Home King Charles desperately wanted to live in – but the Queen gave it away

King Charles already had access to an impressive portfolio of homes that stretched as far south as Tamarisk House on the Isles to Scilly to The Castle of Mey in Northern Scotland – but he has now added several more.

While many of these official residences are controlled by The Crown Estate there are some properties, such as Balmoral Castle and Sandringham House, which are privately owned.

Throughout his many years as Prince of Wales, The King lived in a number of properties – but always had his eye on one home in particular.

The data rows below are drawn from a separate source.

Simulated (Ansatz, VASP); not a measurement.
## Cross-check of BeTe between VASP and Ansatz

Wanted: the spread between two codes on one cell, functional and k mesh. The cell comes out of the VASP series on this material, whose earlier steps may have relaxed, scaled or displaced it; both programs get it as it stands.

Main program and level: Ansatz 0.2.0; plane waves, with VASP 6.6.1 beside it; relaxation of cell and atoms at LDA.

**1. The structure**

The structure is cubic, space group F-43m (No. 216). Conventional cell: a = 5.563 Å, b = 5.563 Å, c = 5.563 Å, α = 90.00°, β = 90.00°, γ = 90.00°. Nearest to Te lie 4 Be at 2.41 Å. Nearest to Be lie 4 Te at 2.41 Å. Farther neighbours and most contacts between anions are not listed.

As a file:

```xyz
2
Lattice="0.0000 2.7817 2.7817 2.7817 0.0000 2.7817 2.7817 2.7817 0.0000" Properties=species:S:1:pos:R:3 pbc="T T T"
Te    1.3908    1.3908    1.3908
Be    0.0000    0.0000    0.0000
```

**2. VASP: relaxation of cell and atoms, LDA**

The home in question is located just a stone's throw from Buckingham Palace and Clarence House and has since been turned over for another purpose. The King's desperation to make the house his home was revealed by the late society diarist Kenneth Rose.

A series of incredible stories from a range of sources and members of the Royal Family were revealed in the diaries of the late society columnist Kenneth Rose when they were published after his death.

The musings involve everything from revelations about the state of Charles' marriage to Diana to the unbelievable story of the late Queen holding a religious service in a bedroom at Sandringham after staff said it was haunted.

Another interesting revelation came out about King Charles after he reportedly expressed a deep wish to live at Marlborough House on The Mall, but he was refused as it had already been leased to the Commonwealth Secretariat in 1965. Extracts of Rose's diary were published in The Daily Mail.

After meeting Charles in 1985, he recorded: "Prince Charles would love to live in Marlborough House. ‘I grit my teeth with rage whenever I go to some Commonwealth event there. But what can one do? Once the people get inside a building, it is impossible to throw them out.’"

Elsewhere in his diary entries, Rose revealed an amazing story from Lady-in-Waiting, Prue Penn, that explained how the late monarch had hosted a religious sermon in a room at Sandringham House in Norfolk after staff felt that it was haunted.

He wrote: "Prue Penn [the Queen Mother’s lady-in-waiting] tells me that at Sandringham in the summer, the Queen invited her to attend a little service in one of its rooms conducted by the local parson. The only other person present was the Queen Mother.

"Some of the servants had complained that the room was haunted and did not want to work in it. The parson walked from room to room and did indeed feel some sort of restlessness in one of them.

"This the Queen Mother identified as a ground-floor room which had been turned into a bedroom for George VI during his last months. So the parson held a service there, not exactly of exorcism, which is the driving out of an evil spirit, but of bringing tranquillity.

"The congregation of three took Holy Communion and special prayers were said, I think for the repose of the King’s soul in the room in which he died. The parson said that the oppressive or disturbing atmosphere may have been because of Princess Diana: he had known such things before when someone died a violent death."